Credit:
Corey Jones (writer),
Chris Shontine (photographer)
Most tequila is downed with the close-your-eyes-and-jump approach. You slam a shot, cram a lime in your mouth, and then … wake up naked … next to a total stranger … in a jail cell. But we’re here to defend the sipping of our little friend, and even to go as far as to say that tequila (ahem, good tequila) should be held in the same regard as single malt scotch or cognac. The reason you might be wary of our south-of-the-border friend is that you probably bought extremely shitty tequila when you were younger. There is actually a far greater spectrum of tequila to choose from. According to MaryHelen Guadiana, a bartender at Los Feliz in New York City, “Tequila is not just for shooting and bad hangovers anymore. There’s a whole new world of delicate, complex tequilas that have been aged in old American bourbon barrels and have hints of similar flavors.”

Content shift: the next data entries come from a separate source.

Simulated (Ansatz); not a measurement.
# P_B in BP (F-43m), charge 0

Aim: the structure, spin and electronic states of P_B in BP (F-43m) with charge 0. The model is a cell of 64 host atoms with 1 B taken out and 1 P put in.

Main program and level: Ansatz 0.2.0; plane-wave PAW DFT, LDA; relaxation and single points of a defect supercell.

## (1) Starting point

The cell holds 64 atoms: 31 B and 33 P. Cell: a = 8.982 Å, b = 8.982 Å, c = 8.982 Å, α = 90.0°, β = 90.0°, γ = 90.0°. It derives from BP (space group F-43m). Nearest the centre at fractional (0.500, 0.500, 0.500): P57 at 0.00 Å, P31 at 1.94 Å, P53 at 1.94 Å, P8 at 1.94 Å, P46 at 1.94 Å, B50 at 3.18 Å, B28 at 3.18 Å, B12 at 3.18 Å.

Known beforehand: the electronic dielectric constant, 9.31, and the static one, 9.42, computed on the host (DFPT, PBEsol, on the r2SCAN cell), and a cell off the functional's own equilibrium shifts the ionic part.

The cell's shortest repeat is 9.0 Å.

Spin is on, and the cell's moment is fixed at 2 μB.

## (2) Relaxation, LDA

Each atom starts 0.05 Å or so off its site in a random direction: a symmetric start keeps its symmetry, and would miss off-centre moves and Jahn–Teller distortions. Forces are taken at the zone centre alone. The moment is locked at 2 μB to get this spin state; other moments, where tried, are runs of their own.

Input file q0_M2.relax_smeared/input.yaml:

Good tequila is out there, and it doesn’t need the “lick it, shoot it, suck it” treatment for you to choke it down. A high-end tequila just needs you to sip it. Here are the most important things to look for when picking up a bottle of good tequila: First, if you see the word mixto or gold on the bottle, put it back. Up to 49 percent of these tequilas are hangover-inducing sugar. Instead, stick to only 100 percent pure agave tequilas and you’ll save on the Tylenol the next day. Second, pick either reposado or añejo. Reposados have been aged for a minimum of two months, while anejos have been aged a minimum of one year—and they’re usually priced accordingly. Aging tequila in oak barrels smooths it out and gives it a complexity that makes it sip-worthy, and the longer it’s aged, the smoother it tastes. Guadiana says it best: “Treat tequila like someone you dated in college. They were young, immature, and at times made you nauseous, but now they’ve aged well and are oh so smooth.”